As someone who (used to) travel a lot, the TSA have signs plastered throughout the entire security line to remind you to look through your belongings and make sure you don't have any banned items (they included what they were and had pictures of them too). If you went through airport security with a banned item (such as a knife), what they did was offer you three choices:
- They let you go back outside of security and come back without it (the idea being is you go back to your car and put it back)
- They had a small mailing station where you could mail it back to yourself (you had to pay for mailing, IIRC it was like $5-10)
A friend discovered that he had a pocketknife with him just before he was about to go through security. So he went out to the airport smoker's area, dug a little hole in the ground, and buried the pocketknife. When he returned from his trip he went back and dug it up.
I had a family member who tried to do a similar thing with a potted plant in the airport lobby, but it was still gone as security apparently runs metal detectors over common hiding places every so often as part of a bomb sweep.

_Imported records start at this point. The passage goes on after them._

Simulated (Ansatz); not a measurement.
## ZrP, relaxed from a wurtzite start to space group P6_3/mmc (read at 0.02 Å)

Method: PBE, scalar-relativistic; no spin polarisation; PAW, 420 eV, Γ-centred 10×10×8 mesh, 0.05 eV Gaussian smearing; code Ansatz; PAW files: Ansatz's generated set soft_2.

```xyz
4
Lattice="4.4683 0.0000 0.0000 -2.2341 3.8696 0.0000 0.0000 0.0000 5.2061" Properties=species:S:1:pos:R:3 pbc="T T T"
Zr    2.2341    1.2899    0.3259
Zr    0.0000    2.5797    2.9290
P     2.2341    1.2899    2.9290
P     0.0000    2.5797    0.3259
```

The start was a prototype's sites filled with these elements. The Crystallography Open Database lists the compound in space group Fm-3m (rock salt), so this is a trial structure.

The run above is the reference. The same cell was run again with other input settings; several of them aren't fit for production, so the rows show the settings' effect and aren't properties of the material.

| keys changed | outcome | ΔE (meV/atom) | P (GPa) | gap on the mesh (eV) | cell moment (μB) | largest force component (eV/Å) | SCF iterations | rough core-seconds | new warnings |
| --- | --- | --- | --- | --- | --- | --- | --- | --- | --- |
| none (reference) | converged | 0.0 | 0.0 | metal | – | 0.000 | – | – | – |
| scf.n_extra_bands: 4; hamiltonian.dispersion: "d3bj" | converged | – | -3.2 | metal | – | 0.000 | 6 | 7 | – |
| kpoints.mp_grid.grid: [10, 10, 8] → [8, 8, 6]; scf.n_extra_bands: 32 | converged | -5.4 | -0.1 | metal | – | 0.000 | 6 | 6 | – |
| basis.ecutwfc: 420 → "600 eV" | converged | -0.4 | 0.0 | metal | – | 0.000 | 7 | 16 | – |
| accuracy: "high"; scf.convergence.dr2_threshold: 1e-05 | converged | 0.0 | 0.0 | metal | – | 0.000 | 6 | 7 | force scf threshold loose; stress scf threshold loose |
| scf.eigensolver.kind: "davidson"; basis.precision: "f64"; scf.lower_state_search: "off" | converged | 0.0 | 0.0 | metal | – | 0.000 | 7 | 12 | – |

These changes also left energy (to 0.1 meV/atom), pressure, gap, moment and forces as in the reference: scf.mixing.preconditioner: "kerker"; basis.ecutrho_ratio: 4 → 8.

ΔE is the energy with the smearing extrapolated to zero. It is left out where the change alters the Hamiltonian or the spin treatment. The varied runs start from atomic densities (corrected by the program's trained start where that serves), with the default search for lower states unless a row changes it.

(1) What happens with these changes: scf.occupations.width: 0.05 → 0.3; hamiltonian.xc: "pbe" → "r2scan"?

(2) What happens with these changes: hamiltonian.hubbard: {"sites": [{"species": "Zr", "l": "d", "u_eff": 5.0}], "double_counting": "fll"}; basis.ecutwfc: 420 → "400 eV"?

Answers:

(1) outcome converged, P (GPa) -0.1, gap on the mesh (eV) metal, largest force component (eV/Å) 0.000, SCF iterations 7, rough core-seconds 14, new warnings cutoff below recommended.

The TSA is responsible for creating the roadblock, and therefore should be responsible for keeping travelers whole. "read the rules" is not a justification for their policies, as it's common to have an arbitrarily-prohibited item hide in your bag. Especially the types of items that you want to live in your backpack (eg pocket knives) that you have to make sure to unpack before the airport.
For anything that can be checked on the airplane, there should be a free miniature bag that gets added to your checked luggage.
Anything that cannot ride on the airplane but can be ground shipped should get you a free envelope to ship.
For the remaining stuff (eg bulging lithium batteries), there should be a system whereby you can leave it at the checkpoint to be picked up by someone else within the same day.
Failing all of those, disposal should be the last option.
> The TSA is responsible for creating the roadblock, and therefore should be responsible for keeping travelers whole. "read the rules" is not a justification for their policies, as it's common to have an arbitrarily-prohibited item hide in your bag. Especially the types of items that you want to live in your backpack (eg pocket knives) that you have to make sure to unpack before the airport.
Knives aren't "arbitrarily-prohibited item[s]". There's a quite famous case of a series of hijackings that were done with box-cutters (e.g. utility knives), that resulted in 3,000 dead.
... and which will never succeed again. "Arbitrarily-prohibited" was a jab at everything else they've seen fit to condemn by extension, for example pliers. It's not just knives that you have to be concerned about, but anything remotely non-basic that you otherwise keep in your backpack.
That seems a little...overconfident. While some of the TSA stuff is definitely security theater that adds little value, not all of it is.
> "Arbitrarily-prohibited" was a jab at everything else they've seen fit to condemn by extension, for example pliers. It's not just knives that you have to be concerned about, but anything remotely non-basic that you otherwise keep in your backpack.
You can carry on pliers, just as long as they're less than 7 inches long:
The pair of pliers I have is 7.25 inches long. That rule seems quite reasonable to me.
They do have a difficult task: write rules that can be executed quickly by relatively low-level employees to exclude items that could be used as a weapon or be a danger to the plane. I doubt that's even possible to do without creating corner cases that someone could gripe about.
Just a guess, but the TSA probably pays a contacting company to take all of the confiscated items away. Then the contacting company disposes of can't be sold and sells the rest.
If they consider them to be safe enough that it is not unethical to sell them in job lots to members of the general public, maybe they shouldn't be seizing them in the first place?
Before the change in policy you could choose to have the items moved to checked baggage, or packaged and shipped separately. Seizing the items is not the only alternative to letting them into the cabin.
Since they are legal items that are merely prohibited to transport through the checkpoint, and since no forefeiture action has been taken which would lawfully deprive the owner of title, only a seizure of possession to prevent the prohibited action, they should be held for return to the owner outside of the secured area with storage charge (and shipment charge if an option for remote return is provided) covering reasonable actual costs only.
Anything else would seem to be deprivation of property without due process and taking for public use without just compensation, in violation of both the due process and takings clauses of the 5th Amendment.
The owner is given the option to either go put it back in their car, ship it to themselves for a small fee, or let the TSA take it. It's not like "hey, you screwed up and now you lose this item for good!"
“small” fee my ass. When the TSA confiscated a camping knife I kept in my backpack and forgot about, the agent said it’s about $20. Also, for someone who boards in 30 minutes with a TSA line just as long, they don’t really have a choice: it’s lose the item, or miss your flight. So I had to let them take it.
Why? It's common knowledge and well signed [1] that knives aren't allowed on planes. IIRC, the TSA does people with knives the option of getting out of line to take their knife home, but most people don't bother because it's more important to them to catch their flight.